By issuing Europe’s first sovereign sustainability-linked bond this week, Slovenia has cemented its status as one of the continent’s most innovative and far-sighted countries.
It deserves that reputation not just as a bond issuer, because the essence of an SLB is performance in real life. Slovenia has committed to lowering its greenhouse gas emissions, not counting land use, 35% from 2005 to 2030.
That is a national target, carefully undertaken, and was not driven by the bond. But the €1bn 10 year note it issued this week has carved the target into the public consciousness by promising a financial forfeit if Slovenia misses it.
The actual sum is small — a 50bp step-up on the last 3.125% coupon, which would cost €5m. That is just a 1.6% increase in the total interest bill for the bond over 10 years of €312.5m.
Scholars of SLBs have fretted about whether the coupon step-ups offered are big enough to act as material incentives for issuers to hit their targets — or for investors to find value in the instrument.
But, especially in the sovereign context, that misses the point. By issuing the SLB, Slovenia has made that 35% target a public issue, a market issue and a political issue.
Whether it scrapes through to hit the target, sails past it or fails, people will notice, and the heat will be on the government.
Some supporters believe SLBs can help to hold governments to their sustainability promises, even when the ruling politicians change.

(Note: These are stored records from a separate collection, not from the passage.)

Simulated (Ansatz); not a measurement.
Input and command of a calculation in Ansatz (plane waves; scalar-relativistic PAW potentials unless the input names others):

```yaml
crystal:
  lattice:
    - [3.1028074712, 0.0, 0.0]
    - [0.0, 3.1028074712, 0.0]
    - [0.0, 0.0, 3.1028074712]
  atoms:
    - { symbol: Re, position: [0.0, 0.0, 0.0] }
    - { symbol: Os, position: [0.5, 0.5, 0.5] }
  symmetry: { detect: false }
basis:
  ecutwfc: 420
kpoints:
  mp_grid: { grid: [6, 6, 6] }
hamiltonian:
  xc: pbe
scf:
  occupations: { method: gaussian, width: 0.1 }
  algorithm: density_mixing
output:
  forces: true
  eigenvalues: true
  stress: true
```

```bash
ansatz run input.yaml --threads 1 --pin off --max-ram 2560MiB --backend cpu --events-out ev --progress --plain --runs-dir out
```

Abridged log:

That may work. Equally, the SLB could become a punchbag for the opposition or a new government, a political provocation. But either way, the SLB will ensure there is lots of attention. That in itself sharpens the need to plan well, deliver and hit the target.
The purpose of sustainable finance is communication — to inform investors and other stakeholders, in a verifiable way, of the issuer’s actions towards a greener and more socially just future.
For governments wanting to communicate financially that they are committed to sustainability, there is no clearer way than an SLB.
Slovenia has shown other European countries how to tell the world that when they set a sustainability goal, they mean it.